The Wellcome Collection team led five guided slow-looking sessions, each facilitated by a different staff member and focused on a distinct body of work.
Isabelle Gapomo guided participants in close observation of a photograph by Marc Ferrez from the Hard Graft exhibition, titled ‘Escravos em terreiro de uma fazenda de café na região do Vale do Paraíba’ (c.1882), examining how plantation labor was depicted by early photographers and how those images are experienced today.


Griff Davies led a session centered on the dream-inspired paintings of Bryan Charnley, using the imagery to prompt discussion around mental health.


Sana Siddiqui reprised her popular session last year and used vintage food advertisements to evoke memory and sensory response.
In the Reading Room, Isabel Greenslade gathered participants around “Closing Neural Tube Dress,” a sculptural garment that encouraged reflection on abstraction.

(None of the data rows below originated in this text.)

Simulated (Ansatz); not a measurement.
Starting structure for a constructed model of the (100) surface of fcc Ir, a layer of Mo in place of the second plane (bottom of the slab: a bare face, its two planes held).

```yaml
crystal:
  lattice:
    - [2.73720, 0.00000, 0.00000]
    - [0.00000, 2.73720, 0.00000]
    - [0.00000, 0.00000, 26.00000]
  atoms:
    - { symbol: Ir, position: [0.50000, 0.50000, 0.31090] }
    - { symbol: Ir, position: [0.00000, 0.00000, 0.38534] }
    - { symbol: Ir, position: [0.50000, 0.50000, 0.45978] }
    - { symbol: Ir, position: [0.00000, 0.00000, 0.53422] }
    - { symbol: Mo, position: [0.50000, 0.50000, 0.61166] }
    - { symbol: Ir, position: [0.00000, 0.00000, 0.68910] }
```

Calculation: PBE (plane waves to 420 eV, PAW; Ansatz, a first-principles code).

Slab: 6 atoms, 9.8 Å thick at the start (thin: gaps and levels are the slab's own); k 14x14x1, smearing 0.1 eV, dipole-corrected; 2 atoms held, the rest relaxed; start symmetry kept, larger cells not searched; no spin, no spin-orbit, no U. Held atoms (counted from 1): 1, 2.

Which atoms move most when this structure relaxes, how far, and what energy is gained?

Jake Blackavar led a session that moved through multiple floors of the museum, selecting a sculpture, a video work, and a pair of paintings to explore how different media and gallery contexts shape the slow-looking experience.




In addition to the guided sessions, the museum designated a room as a Slow Art Day hub where tours began and visitors could drop in to learn more about the event. In this space, visitors were invited to practice slow looking independently using a rotating screen of images from Wellcome Collection’s holdings, which changed every ten minutes.



What a thoughtful and well-designed program. Wow.
We at Slow Art Day HQ thank Jake Blackavar and the entire Wellcome Collection team for continuing to lead the way in producing meaningful and multi-dimensional experiences.
We eagerly look forward to what they come up with for Slow Art Day 2026.